As a number of operational centers have implemented four-dimensional Ensemble-Variational (4D EnVar) Data Assimilation (DA) for their global models, the Developmental Testbed Center (DTC) continues to conduct testing and evaluation of the GSI (Gridpoint Statistical Interpolation) 4D hybrid EnVar system for regional 3-km High Resolution Rapid Refresh (HRRR), as part of the efforts to improve the convective scale and cloud resolving numerical weather predictions at the National Oceanic and Atmospheric Administration Earth System Research Laboratory (NOAA/ESRL).
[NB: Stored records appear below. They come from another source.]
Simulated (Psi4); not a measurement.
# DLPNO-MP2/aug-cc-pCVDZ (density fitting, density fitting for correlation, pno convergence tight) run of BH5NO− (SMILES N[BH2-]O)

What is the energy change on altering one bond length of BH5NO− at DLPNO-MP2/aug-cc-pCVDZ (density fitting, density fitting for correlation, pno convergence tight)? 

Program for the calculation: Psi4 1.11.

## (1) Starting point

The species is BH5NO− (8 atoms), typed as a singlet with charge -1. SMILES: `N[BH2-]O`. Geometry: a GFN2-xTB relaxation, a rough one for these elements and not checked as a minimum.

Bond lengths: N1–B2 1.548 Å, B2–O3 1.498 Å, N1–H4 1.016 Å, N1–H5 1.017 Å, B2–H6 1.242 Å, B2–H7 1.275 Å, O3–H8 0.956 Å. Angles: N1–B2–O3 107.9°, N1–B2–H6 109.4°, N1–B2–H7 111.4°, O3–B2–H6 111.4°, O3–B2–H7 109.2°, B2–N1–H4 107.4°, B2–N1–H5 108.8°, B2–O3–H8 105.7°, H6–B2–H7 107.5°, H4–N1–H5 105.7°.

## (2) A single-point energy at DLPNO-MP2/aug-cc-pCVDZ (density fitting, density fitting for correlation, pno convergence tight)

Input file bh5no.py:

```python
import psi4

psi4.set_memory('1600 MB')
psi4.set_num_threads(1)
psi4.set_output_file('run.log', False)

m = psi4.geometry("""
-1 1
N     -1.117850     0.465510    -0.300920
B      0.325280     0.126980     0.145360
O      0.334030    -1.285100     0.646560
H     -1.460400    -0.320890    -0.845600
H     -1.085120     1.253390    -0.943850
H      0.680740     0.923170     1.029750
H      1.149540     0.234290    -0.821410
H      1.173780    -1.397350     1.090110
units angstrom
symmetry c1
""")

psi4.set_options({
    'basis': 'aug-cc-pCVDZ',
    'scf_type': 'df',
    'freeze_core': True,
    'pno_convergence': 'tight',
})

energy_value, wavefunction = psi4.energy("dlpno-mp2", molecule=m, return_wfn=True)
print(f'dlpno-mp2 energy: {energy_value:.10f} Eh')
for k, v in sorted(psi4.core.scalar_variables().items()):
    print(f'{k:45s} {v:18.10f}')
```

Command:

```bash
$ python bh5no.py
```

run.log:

Due to computational constraint, the operational HRRR 3km domain has been reduced from the CONUS (Continental US) to the central US. The period for the testing and evaluation is set to be September 3-9 of 2016, with hourly update of the initial and boundary conditions from the retrospective 13-km Rapid Refresh (RAP) runs. In addition to the experiments with the hybrid GSI three-dimensional EnVar (3D EnVar) as in the operational HRRR configurations, the hybrid 4D EnVar is applied to the reduced HRRR domain to investigate whether the 4D hybrid EnVar system improves upon the performance of the benchmark HRRR. Two-hours pre-forecast runs from each cycle are conducted to provide GSI backgrounds at three different time levels (t-1hr, t and t+1hr) to match the observations in three time bins. The 80-member global ensemble forecasts at three time levels provide time-variant, flow dependent background errors to the GSI in addition to the climatology background errors. Preliminary results suggest that the hybrid 4D EnVar GSI analysis gives better match between the observations and the HRRR background than the 3D EnVar in wind and humidity. Additional experiments with regional 3-km ensemble forecasts in the hybrid 3D EnVar as compared to the 3D EnVar using the low-resolution GFS ensemble suggests the potential benefit of applying high resolution regional ensembles in the 4D EnVar for better background error representative and therefore better forecasts.